Appointment of evaluator.
The court may, in its discretion in any case, appoint an attorney to make an independent assessment and advise the court whether the financial terms of the proposed transfer agreement are fair and reasonable, and whether the transfer is in the best interests of the payee and the payee's dependents. The evaluator must present the findings of the evaluation to the court at or prior to a hearing on the application. All costs and reasonable fees for the evaluator shall be borne by the transferee.

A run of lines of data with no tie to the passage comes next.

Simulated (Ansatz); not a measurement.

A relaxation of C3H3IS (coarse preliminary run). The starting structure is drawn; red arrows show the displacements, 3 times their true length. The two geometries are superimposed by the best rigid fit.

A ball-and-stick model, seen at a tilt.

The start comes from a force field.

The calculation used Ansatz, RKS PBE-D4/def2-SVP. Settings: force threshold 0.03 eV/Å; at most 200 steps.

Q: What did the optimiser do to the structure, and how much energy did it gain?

Unenforceable confessions of judgment.
A provision in a transfer agreement giving a transferee power to confess judgment against a payee is unenforceable
549.31 Sub 1 b(5) Conditions for transfer of structured settlement payments
an itemized listing of all brokers' commissions, service charges, application fees,
processing fees, closing costs, filing fees, referral fees, administrative fees, legal fees, notary
fees, and other commissions, fees, costs, expenses, and any other charges payable by the
payee or deductible from the gross amount otherwise payable to the payee and verification
that the total fees and charges do not exceed two percent of the total compensation payable
to the payee;
[549.315] DISCOUNT RATE.
The discount rate used in determining the net amount payable to the payee under the
transfer agreement may not exceed an annual percentage rate of prime plus five percentage
points calculated as if the net amount payable to the payee was the principal of a consumer
loan made by the transferee to the payee, and if the structured settlement payments to be
transferred to the transferee were the payee's payments of principal plus interest on such
loan. For purposes of this subdivision, the prime rate shall be as reported by the Federal
Reserve Statistical Release H.15 on the first Monday of the month in which the transfer
agreement is signed by both the payee and the transferee, except when the transfer agreement
is signed prior to the first Monday of that month then the prime rate shall be as reported by
the Federal Reserve Statistical Release H.15 on the first Monday of the preceding month.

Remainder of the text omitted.